LeBlanc, a landscape architect, and Monnahan, an architect, whose firms, LeBlanc Jones Landscape Architects and Kelly Monnahan Design, are in the same office in Boston’s South End, designed the 3,500-square-foot main house in 2001 after renting houses on Outer Cape Cod for years. In 2007, they completed their master plan by adding a pool, gardens, and a 1,750-square-foot guesthouse because, says Monnahan, “Our family grew and we love when people stay.” That their family is scattered around the globe gives more weight to this spot as a gathering place. “Kelly’s brother and two nephews live in Europe, and his sister and her family live in Seattle,” says LeBlanc. “My family is in Louisiana. It’s rare that New England is at the center, but it is.”
The houses, plus a small art studio added for LeBlanc in 2013, all built by Pratt Construction of Marstons Mills, Massachusetts, are fully in tune with each other, proving that when two design professionals live together and combine their talents, magic happens. “We overlap a lot,” says LeBlanc about their landscape and architecture backgrounds. But, “at the extremes of each of our fields, we defer. Though we do talk about it together.”
The guesthouse, with a living space, kitchenette, three bedrooms, and a bathroom on the second floor plus another bathroom and a laundry area next to the garage on the first floor, provides the space needed for family visits as well as the functionality of a pool house. Monnahan designed the building’s roof to cover part of the mahogany walkway — a path lined with a garden wall sheathed in white cedar shingles (to match both buildings) — that connects the driveway, pool, garden, bluestone terrace, and main house.

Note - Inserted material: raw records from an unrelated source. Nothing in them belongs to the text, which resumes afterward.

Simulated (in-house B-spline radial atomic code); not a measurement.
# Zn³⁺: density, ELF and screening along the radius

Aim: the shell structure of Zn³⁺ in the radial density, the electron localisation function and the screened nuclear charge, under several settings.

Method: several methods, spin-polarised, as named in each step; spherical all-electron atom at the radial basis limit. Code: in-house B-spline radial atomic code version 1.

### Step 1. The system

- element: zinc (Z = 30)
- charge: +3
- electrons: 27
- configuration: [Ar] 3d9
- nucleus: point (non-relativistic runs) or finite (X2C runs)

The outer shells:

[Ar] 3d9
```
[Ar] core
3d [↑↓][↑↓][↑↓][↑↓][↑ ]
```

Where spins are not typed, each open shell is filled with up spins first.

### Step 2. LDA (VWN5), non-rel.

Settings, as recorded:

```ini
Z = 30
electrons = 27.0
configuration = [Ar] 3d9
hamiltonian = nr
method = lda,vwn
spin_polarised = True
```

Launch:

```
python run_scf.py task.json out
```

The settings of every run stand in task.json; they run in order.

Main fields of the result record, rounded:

Because trees surround the lot, “you don’t see the distant views,” says Monnahan. “You don’t see those until you enter the main house and go to the second floor.” To capitalize on those vistas, the house has an upside-down layout with kitchen, dining, and living spaces on the upper level. Two guest bedrooms, a bath, a den, laundry, and a master suite are on the ground floor. Off the living room is a deck, where a ladder leads those adventurous enough to climb it to a widow’s walk and a small lookout where the view is panoramic.
LeBlanc and Monnahan looked to fishing huts, tobacco barns, and 1920s postcards of Cape Cod for design inspiration. “My aesthetic is more modern,” says Monnahan, “but the house is designed not to be a spaceship that landed in Truro, but not one that has been there for 100 years either. It’s shingled, but it’s bright and open and tall.”
“The main house was surrounded by native plants on three sides,” says LeBlanc, but adding the guesthouse and pool presented the irresistible opportunity for him implement the “articulated, gardenesque garden” that he craved. Having served clients on Cape Cod and the islands, he knows wind and salt make for a rough growing environment. “This is a good testing ground for a lot of ideas,” he says. Around the pool, lawn, and terrace, he has planted Japanese forest grass, Walkers Low catmint, and shrubs such as fragrant viburnum, Snow Queen oak-leaf hydrangea, and Red Sprite winterberry. The garden spaces form an east-west axis that intercepts the north-south walkway at an opening in the garden wall, where pale pink ‘New Dawn’ climbing roses gracefully grow. Around the rest of the house and guesthouse, native plantings such as beach grass, boxwood, bearberry, and cedar and spruce trees keep the site natural and easy to maintain.
Inside, living spaces are voluminous while bedrooms are kept modest. Furniture designed by Midcentury Modernists Richard Schultz, Fritz Hansen, and Herman Miller is peppered throughout the mainly white spaces, which are enveloped by uniformly painted plaster walls. “I like the texture the raw plaster has,” says Monnahan. “It’s almost like stone.” Decorations, such as LeBlanc’s collections of antique potato mashers, wooden mallets, spindles, and levels, are displayed in rotation so clutter is kept to a minimum.
Compared with their Boston loft, where there is no outdoor space, storage, or any real accommodation for guests, here LeBlanc and Monnahan (and their pug, Logan) have the luxury of spreading out, relaxing, and cooking. LeBlanc uses the house as “a springboard to stretch the weekend,” often working on his laptop and making visits to clients’ sites. Monnahan, on the other hand, tries hard not to work when he is here. (There is no office on purpose.) Both appreciate how special this home is to them. When here, they live simply, relishing the details of the day-to-day.
For example, in the master bedroom, large four-over-four windows stretch from the floor to the ceiling, because, says Monnahan, “We really wanted to have a connection with the landscape.” Adds Leblanc, “When you lie in bed, you can see the sky.”
LeBlanc and Monnahan agree on aesthetic points. It’s a system involving nature, their values, and the work they do and take pride in. Take the all-white interior, which, LeBlanc explains, makes “the sunsets beautiful even inside the house. The sun is like an orange spotlight going down, and it’s completely reflected inside.”
Adds Monnahan, because they do, after all, also have a view of the sunrise on the east, “That phenomenon happens twice a day.”